English

India

Tamil Nadu government steps up repression to crush bus strike

The Tamil Nadu state government in south India has resorted to all means possible to break a two-week statewide strike of 125,000 bus workers, which it had provoked by slashing this year’s Deepavali Festival bonus. Having cut the bonus from 20 percent of annual salary (6,000 rupees or $US125) to 8.33 percent, Chief Minister Paneerselvam has threatened to sack strikers, warning of “disciplinary action”.

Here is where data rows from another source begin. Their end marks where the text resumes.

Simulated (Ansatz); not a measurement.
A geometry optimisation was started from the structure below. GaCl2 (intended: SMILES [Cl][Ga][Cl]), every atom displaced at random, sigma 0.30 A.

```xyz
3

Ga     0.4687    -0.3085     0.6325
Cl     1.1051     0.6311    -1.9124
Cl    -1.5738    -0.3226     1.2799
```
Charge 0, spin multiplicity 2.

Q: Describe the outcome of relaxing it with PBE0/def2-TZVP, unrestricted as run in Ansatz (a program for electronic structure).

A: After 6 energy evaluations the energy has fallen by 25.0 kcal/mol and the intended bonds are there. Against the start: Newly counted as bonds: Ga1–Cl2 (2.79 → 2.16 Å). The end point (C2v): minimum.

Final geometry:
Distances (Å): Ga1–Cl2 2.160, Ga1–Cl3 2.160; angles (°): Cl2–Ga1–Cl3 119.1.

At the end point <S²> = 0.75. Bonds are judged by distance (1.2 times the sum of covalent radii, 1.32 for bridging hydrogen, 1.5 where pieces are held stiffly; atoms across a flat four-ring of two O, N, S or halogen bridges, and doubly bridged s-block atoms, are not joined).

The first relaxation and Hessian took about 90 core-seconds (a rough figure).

The government has already unleashed massive police repression to crush the strike, which began on November 9. Within five days, about 11,000 workers had been arrested. On November 17, another 2,000 bus workers, their wives and children were jailed for picketing. In all, more than 12,000 strikers and supporters are now in prison. Nearly 4,000 were picked up at the outset of the strike as a “preventive measure,” while the remainder have been jailed for specific alleged offences, including exercising their democratic right to picket bus depots.

Trade union leaders called a one-day token general strike on November 23 to pressure the All India Anna Dravida Munnetra Kazhakam (AIADMK)-led government to add a few percentage points to the bonus in order to resolve the dispute.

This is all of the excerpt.